Costa Rican Indigenous Day gave the country a reason to celebrate the country’s eight native groups on Wednesday. But for indigenous leaders who traveled to San José to meet with future legislators, celebrating came second to working to promote a law to improve these communities – the proposed Law of Autonomous Development of Indigenous Communities was the hot topic at the Legislative Assembly, where indigenous leaders gathered and met with legislators-elect to promote the 10-year-old bill.
The proposed law seeks to return control of indigenous affairs to the indigenous, explained National Indigenous Roundtable coordinator Donald Rojas, a fundamental step in promoting development in the country’s 24 indigenous territories, many of which he said are in a state of “chaos.”
“There’s not adequate health care, education or infrastructure,” Rojas said. “There’s a lack of investment in these communities and no options for improving them in the future. Today you see indigenous people living in the streets of San José, and that’s a sign that something is wrong.”
Statistics corroborate Rojas’ concerns – a Public Health Ministry study of infant mortality found that in some indigenous areas, there were 17 infant deaths per every 1,000 live births between 1995 and 1999, compared to seven deaths per 1,000 births in the rest of Costa Rica (TT, Oct. 14, 2005). This figure has legislators worried about indigenous areas meeting the country’s Millennium Development Goals established by the United Nations (see separate story).
If legislative action is not taken to improve conditions for the indigenous, leaders may file a complaint before the Inter-American Commission on Human Rights, Rojas said. A group of indigenous leaders presented the commission with a report on the state of Costa Rica’s indigenous affairs in March 2005, and the commission ordered legislators to act, but did not give them a time frame.

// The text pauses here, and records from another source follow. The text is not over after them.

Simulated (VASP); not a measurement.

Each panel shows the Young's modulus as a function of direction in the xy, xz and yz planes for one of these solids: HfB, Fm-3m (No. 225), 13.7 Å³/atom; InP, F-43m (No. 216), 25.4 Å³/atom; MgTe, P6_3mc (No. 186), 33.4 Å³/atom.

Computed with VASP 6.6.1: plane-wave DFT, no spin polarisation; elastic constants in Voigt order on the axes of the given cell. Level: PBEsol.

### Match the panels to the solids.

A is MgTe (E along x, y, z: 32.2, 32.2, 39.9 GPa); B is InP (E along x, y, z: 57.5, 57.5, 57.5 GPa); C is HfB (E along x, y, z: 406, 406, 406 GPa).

Rojas said indigenous leaders will give lawmakers until March 2007 to implement policies to improve conditions for the indigenous before approaching the commission again.
They’d be satisfied if the Law of Autonomous Development of Indigenous Communities, now in the Social Affairs Committee of the Legislative Assembly, is passed. The law addresses land rights, health and government in indigenous territories and includes a plan for slowly returning the country’s 24 indigenous territories – which, according to Rojas, have either been informally taken over by nearby communities or legally belong to no one – to the indigenous and requires that the government recognize “all forms of organization within indigenous communities” and that “social representation and administration of these territories conform to their own traditions.”
If the committee sends the bill to debate on the legislator’s main floor, it has a chance of being passed this upcoming legislative session, which begins May 1.
Vice-president of the Ngöbe Cultural Association Pablo Sibar added that indigenous communities are losing their identities at the hands of outside control and agreed that returning indigenous lands to these communities is a crucial step.
“This has historically been a country of whites and the indigenous have never moved into any institutional spaces … there are no indigenous people in the legislature,” Sibar said. “If we’re going to move ahead, it’s important that we have autonomy over our development,” Sibar said.
According to the 2000 census, there are 63,876 indigenous people living in Costa Rica, or 1.7% of the population. The country’s eight indigenous groups are the Bribri, Cabécar, Bruncas, Ngöbe, Huetare, Maleku, Chorotega and Teribe.
In the spirit of Costa Rican Indigenous Day, indigenous leaders laid flowers at the foot of a monument honoring Pablo Presbere in the courtyard of a Legislative Assembly building. Presbere fought for the rights of Costa Rica’s native inhabitants before Spanish colonizers killed him July 4, 1710.